The overriding purpose of the voter registration laws is to ensure the constitutional principle of one man, one vote. How can you convict White of two felony counts of vote fraud and two felony counts of perjury for registering in a precinct in the same town within the same county and casting a single ballot in one election when the Attorney General concedes he was a legally registered voter of that town and county entitled to cast a vote on the basis that he should have registered and voted in a different precinct than he was registered and voted? Does that not fly in the face of the Attorney General's previous argument that our election laws are to be "liberally construed" to "prevent disenfranchisement"? Is that the form of vote fraud the legislature intended that persons could be prosecuted for when they enacted those laws? I think not. Lest we forget that the Marion Co. Election Board determined that former Sen. Richard Lugar had illegally registered and cast ballots repeatedly from an address at which he had no legal claim for arguing was his legal residence for 35 years. Was he prosecuted? Absolutely not. In fact, this same Attorney General actually defended Lugar's clearly illegal voter registration as legal.
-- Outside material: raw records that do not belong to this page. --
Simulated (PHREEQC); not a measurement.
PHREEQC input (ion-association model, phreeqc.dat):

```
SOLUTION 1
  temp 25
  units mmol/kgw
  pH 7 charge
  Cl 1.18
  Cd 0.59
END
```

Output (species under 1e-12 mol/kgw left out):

Other arguments proffered by the Attorney General in his brief are equally as concerning. White was found guilty of felony perjury for listing the Broad Leaf address instead of the Overview Drive address on the marriage license application he completed for the Hamilton Co. Clerk's Office. The Attorney General agrees that White was a resident of Hamilton Co. when he completed the marriage license application but that he made a material misrepresentation on the application by listing the Broad Leaf address as his residence. The Attorney General cites no cases in support of its argument that a person's address on a marriage license application can be the basis for finding a person guilty of perjury but chides White for not providing any cited cases for the proposition that his county of residence was the material information requested, not a more exacting, "true, fixed and permanent" address at which he resided. I venture to guess that many unmarried persons shacking up prior to their marriage use different addresses on their marriage license application, none of whom are ever prosecuted for having done so.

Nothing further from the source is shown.